Friday, August 14, 2015

Scrollers Preview - Parshat Re'eh 2015

Parashat Re’eh covers a wide-ranging set of laws and rules for the Israelites once they enter the land. First, we are told that the people will pronounce words of blessing and of curses from the top of two mountains when they cross over the Jordan river into the land.

Then we have laws that reflect main principles of Deuteronomy – strict monotheism and the centralization of worship in one location where God will cause God’s name to dwell.

We are told to destroy all sites where idolators used to worship (those idolators whom we have already conquered and dispossessed). According to Deuteronomy, our people up until now have worshiped God at various places. When they enter the Land they are only allowed to worship God at one central location where God will choose to “establish His name.” Because many people will live a significant distance away from this place, the laws about slaughtering for meat are being amended. You no longer have to bring every domestic animal you want to eat to the sanctuary first for slaughter. But you must not eat the blood – pour it out on the ground like water. Because “the blood is the life.”

We are warned to protect ourselves from seduction into worshiping other gods by false prophets, dream-interpreters, and even our own family members. God is testing our loyalty through them. They must be put to death. If a town has turned away from God, we need to kill all the inhabitants and destroy the town.

Along the same theme of setting ourselves apart from other peoples, we then have laws of mourning and of kashrut. We are told not to follow the ways of the other peoples, because we are a consecrated people “am kadosh.”

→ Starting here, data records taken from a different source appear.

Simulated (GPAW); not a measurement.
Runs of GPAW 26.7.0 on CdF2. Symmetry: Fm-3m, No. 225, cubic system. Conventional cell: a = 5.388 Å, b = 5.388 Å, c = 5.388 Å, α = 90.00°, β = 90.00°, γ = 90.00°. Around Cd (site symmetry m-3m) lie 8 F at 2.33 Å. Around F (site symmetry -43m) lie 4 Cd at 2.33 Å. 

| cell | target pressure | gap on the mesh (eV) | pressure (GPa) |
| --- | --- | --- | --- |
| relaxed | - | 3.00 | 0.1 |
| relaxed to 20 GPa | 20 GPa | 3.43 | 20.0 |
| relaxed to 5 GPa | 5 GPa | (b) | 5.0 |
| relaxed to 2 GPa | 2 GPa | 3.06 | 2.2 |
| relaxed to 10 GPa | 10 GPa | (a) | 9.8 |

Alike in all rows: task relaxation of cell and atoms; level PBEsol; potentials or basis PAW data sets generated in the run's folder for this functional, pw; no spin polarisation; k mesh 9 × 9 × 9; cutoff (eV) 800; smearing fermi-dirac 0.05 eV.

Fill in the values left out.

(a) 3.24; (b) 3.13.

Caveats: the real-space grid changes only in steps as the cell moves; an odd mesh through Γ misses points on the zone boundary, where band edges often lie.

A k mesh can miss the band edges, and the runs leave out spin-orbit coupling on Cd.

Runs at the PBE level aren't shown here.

The next section of laws deals more with how we are to treat the poor in our midst. Every seventh year all debts are remitted. We are commanded to help our needy kinsman by giving and loaning to him readily. Included here are laws of indentured servitude and slavery. A postscript tells us to sacrifice all male firstlings. But if it has a defect, you do not sacrifice it but eat it in your settlement – but remember again to pour out the blood first.

Lastly, we have the laws of the Passover sacrifice, of Shavuot and Sukkot, the three pilgrimage festivals, and we are commanded to rejoice!

One of the questions I have this year is about the opening of the parasha – How are we to discern between blessing and curse? Is it so simple to distinguish between these phenomena in our lives?


I also want to spend some time on the section that deals with the poor in our midst. I’ll bring you a section of Talmud that I studied this summer that riffs on the verse in our parasha which says that we must provide “sufficient for his need,” meaning the need of the poor person. The rabbis discuss at length what “sufficient” actually means, and whether to use an objective or subjective standard for determining this.